Then there’s the dialogue—the tiring, on-the-nose dialogue. Confronting John after he makes love to his estranged (VAMPIRE! SHE’S A VAMPIRE!) wife, Sally barks out, “Did you come inside her or did you shoot on her tits, like you do with me?” In case the implication of that question is lost on the audience, she clarifies it—twice. “With the whore, it’s always on the tits. That’s what I am to you, a whore.” You can’t accuse AHS of obfuscation.
Even the sweeter moments and more touching characters suffer in this overworked swelter of storytelling. There’s good logic in Liz Taylor’s desire to settle her unfinished business with her son, and it’s… gosh, it’s just plain nice that Douglas (Josh Braaten) recognizes and accepts him so earnestly. There’s emotional honesty in a son with reservations about a long-absent parent. O’Hare and Braaten act the hell out of their scenes, keeping them understated, dramatic without being melodramatic, and suffused with a delicate tension. But however well-executed they are, they’re simply not necessary enough to be entirely welcome.
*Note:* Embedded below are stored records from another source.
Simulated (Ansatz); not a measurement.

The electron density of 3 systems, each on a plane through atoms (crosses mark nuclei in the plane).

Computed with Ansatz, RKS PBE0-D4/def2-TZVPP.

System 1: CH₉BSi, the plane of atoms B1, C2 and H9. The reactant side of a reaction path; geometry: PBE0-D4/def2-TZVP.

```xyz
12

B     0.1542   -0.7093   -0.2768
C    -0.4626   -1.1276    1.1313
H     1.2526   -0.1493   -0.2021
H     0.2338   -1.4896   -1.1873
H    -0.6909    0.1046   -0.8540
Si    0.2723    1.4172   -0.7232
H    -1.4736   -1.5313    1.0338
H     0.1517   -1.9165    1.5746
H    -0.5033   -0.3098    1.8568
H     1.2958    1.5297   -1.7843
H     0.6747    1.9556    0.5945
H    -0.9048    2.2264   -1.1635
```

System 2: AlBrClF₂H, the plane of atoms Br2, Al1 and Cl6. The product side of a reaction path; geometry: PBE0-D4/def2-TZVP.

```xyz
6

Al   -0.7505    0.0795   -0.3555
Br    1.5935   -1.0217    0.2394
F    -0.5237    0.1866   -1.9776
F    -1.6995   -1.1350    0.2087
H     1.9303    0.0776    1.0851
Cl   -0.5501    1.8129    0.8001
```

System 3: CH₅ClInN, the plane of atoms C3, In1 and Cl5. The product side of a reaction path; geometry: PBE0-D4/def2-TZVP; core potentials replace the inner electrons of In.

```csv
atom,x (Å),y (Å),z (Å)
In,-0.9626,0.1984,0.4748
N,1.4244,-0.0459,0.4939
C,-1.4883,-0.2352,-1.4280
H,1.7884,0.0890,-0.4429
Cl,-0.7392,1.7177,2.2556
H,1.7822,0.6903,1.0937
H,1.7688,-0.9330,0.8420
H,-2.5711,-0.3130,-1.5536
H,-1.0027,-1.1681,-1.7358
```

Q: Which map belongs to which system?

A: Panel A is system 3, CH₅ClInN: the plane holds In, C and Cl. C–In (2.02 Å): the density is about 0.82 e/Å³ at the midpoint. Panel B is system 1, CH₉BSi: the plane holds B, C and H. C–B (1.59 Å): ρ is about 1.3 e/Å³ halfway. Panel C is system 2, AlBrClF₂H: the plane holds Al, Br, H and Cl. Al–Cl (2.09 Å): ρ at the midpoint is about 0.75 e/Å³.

“It did feel great at the time, but now I have a bit of a mess to deal with,” The Countess confesses to Donovan over dinner. That could be the motto of AHS writers, who succumb to momentary thrills that leave a lot of stinking remains cluttering up the story. More stories don’t make a show more gripping. Better stories do, and tighter stories do. American Horror Story: Hotel is too much like the arsenal Iris assembles on her chenille bedspread. It’s an embarrassment of choices, and someone needs to just pick one and run with it.
Then again, maybe necessity isn’t a great metric for judging this show. Every time I get fed up with American Horror Story, it pulls out some lagniappe that earns back my attention, my affection, and just a modicum of my trust. “She Gets Revenge” boasts a half-dozen of them, like James March’s leather helmet:
There’s Miss Evers rejoicing over modern detergents and washing machines, and there’s Donovan dancing to “Hotline Bling”:
There’s Will Drake returning from death to embrace his wife, Kim Novak costume and all, and explaining his absence to the police with a line reading straight out of 30 Rock: “I was just exploring the new renovation on the 7th floor and got lost in the hallways for two days!”
And then there’s this:
Iris and Liz Taylor teaming up to strike back at The Countess was inevitable, but it’s still thrilling to see. And it’s a heck of a cliffhanger for the holiday break, showing that no matter how it dawdles along, in the clinches American Horror Story: Hotel can grab a viewer’s attention with delicious, merciless precision. Finally, for one glorious moment, it’s all action and no distractions.
James March is a ludicrous peacock of a man—oh, sure, and evil, just monstrously evil—but he has a point. There’s virtue in ignoring distractions, in sticking to the essentials. And though Liz Taylor was right not to cave to her suicidal impulses, she was also right about this: If you’re going to do something, go big and make a clean exit.